Something to think about by reading the following articles from Financial Times U.K.

Bill Schrader: Servicing demanding companies

By Paul Taylor

PSINet may not be a familiar household or boardroom name in Britain yet,
but the US-based corporate Internet service provider (ISP) is determined
that will change.

The group, which prides itself on innovation and technical excellence, has
built a "gold-plated" network, designed to provide its mainly corporate
customers with a speedy, robust and reliable service. It launched the first
national commercial ISP in the US and now has about 35 per cent of the
market. Outside the US, the group has expanded its network to other
countries including Japan, South Korea, Canada, Holland and the UK.

In Britain, PSINet commissioned a new British network in February and
launched its range of corporate services in May. This enabled PSINet to
take on more than 1,000 corporate customers it had acquired in the UK
through its 1995 purchase of EUnet GB.

Its packet-switched TCP/IP network, which is based on advanced
high-speed ATM (Asynchronous Transfer Mode) and Frame Relay
technologies, is the largest of its kind in the world.

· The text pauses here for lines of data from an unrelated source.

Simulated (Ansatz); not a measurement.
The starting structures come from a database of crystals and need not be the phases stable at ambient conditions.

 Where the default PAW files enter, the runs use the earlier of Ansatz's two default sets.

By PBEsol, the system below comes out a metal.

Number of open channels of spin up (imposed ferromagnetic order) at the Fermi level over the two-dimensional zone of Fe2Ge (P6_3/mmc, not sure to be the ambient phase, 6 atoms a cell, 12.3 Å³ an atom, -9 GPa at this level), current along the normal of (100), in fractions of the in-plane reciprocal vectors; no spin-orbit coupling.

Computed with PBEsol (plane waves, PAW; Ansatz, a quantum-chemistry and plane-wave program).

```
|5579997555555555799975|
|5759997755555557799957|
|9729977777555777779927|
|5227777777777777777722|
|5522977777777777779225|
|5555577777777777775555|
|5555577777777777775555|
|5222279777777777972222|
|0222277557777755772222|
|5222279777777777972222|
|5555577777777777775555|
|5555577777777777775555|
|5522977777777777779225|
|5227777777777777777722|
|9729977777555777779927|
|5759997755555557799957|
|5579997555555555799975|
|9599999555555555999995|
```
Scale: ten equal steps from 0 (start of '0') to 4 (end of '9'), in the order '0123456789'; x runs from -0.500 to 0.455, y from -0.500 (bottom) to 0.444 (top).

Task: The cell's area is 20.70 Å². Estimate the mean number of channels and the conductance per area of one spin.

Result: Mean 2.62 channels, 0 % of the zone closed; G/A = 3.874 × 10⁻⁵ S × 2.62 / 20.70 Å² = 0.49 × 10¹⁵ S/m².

"PSINet brings professional business standards to the global delivery of
Internet products and services," claims
Bill Schrader, PSI's president and chief executive who co-founded the
company in 1989 with Martin Schoffstall.

Schrader and Schoffstall's previous achievements included writing SNMP
- the Simple Network Management Protocol - which has since become a
worldwide networking standard owned and licensed by PSINet.

Despite this technical background, Schrader is passionate about business
on the Internet. "Electronic commerce is the future of the Internet," he says.
But he also believes that business customers - who comprise 80 per cent
of PSINet's client base - require a different type of service from an ISP.

"Businesses want reliability, security and simplicity, and they want us to
take care of everything," he says. In order to serve its target corporate
market, PSINet has designed its network and its services from a different
perspective. Most other Internet service providers are router-based -
meaning that customer traffic faces many short hops along its journey.
These ISPs begin by leasing a dedicated data circuit, putting a router at
each end and then adding new circuits and routers as they are required.

The result, claims PSINet, is an asymmetric network topology which
makes routing more difficult to manage, makes redundancy difficult and
provides multiple vulnerable points of failure. This unbalanced structure
impairs throughput speed, increases costs and uses bandwidth inefficiently.

In contrast PSINet has built an integrated logical network around switches
and high-performance routers designed to optimise bandwidth while
minimising hops and congestion. This has enabled PSINet to offer all its
customers a range of sophisticated corporate services. These include
high-bandwidth managed Internet access, private virtual networks, remote
access services which provide portable Internet access for mobile
employees and Web hosting services.

Schrader argues that to provide the fastest possible and most reliable
access to corporate Web sites, they should be hosted on servers right at
the core of the network backbone itself.

PSINet, which launched its PSIWeb Web hosting service in Britain in July,
takes care of all aspects of manning the site, 24-hours a day while the
customer controls content, costs and updates.

Among the advantages of Web hosting, PSINet claims it eliminates
security concerns, additional staffing and capital investment costs and
provides Web site visitors with reliable first-time access and the ability to
download pages quickly, thereby encouraging more return hits.

Schrader also has strong views on the future of the Internet industry and
predicts a wave of consolidation among the thousands of ISPs in the US
and elsewhere. Within three years he predicts the industry will be
dominated by a handful of global suppliers and small niche companies.

He believes the five global Internet survivors will be the Sprint/France
Telecom/Deutsche Telecom consortium, AT&T Unisource, BT/MCI's
Concert unit, the merged Worldcom/MFS/UUNet Pipex group and, of
course, PSINet. "I don't think there will be room for any other players and
it is too late for new entrants," he says.

He also reckons that the traditional voice telephony network operators will
face an increasingly tough time, and not just because of Internet telephony,
which he believes will remain a niche product used by college students and
expatriates for calling home.

A more potent threat over the next five years, he believes, will come as
existing data applications, such as cheque-clearing services and fax traffic,
move off the circuit-switched networks operated by telephone companies,
and on to the lower-cost and more efficient packet-switched networks
operated by PSINet and the new breed of global networking companies.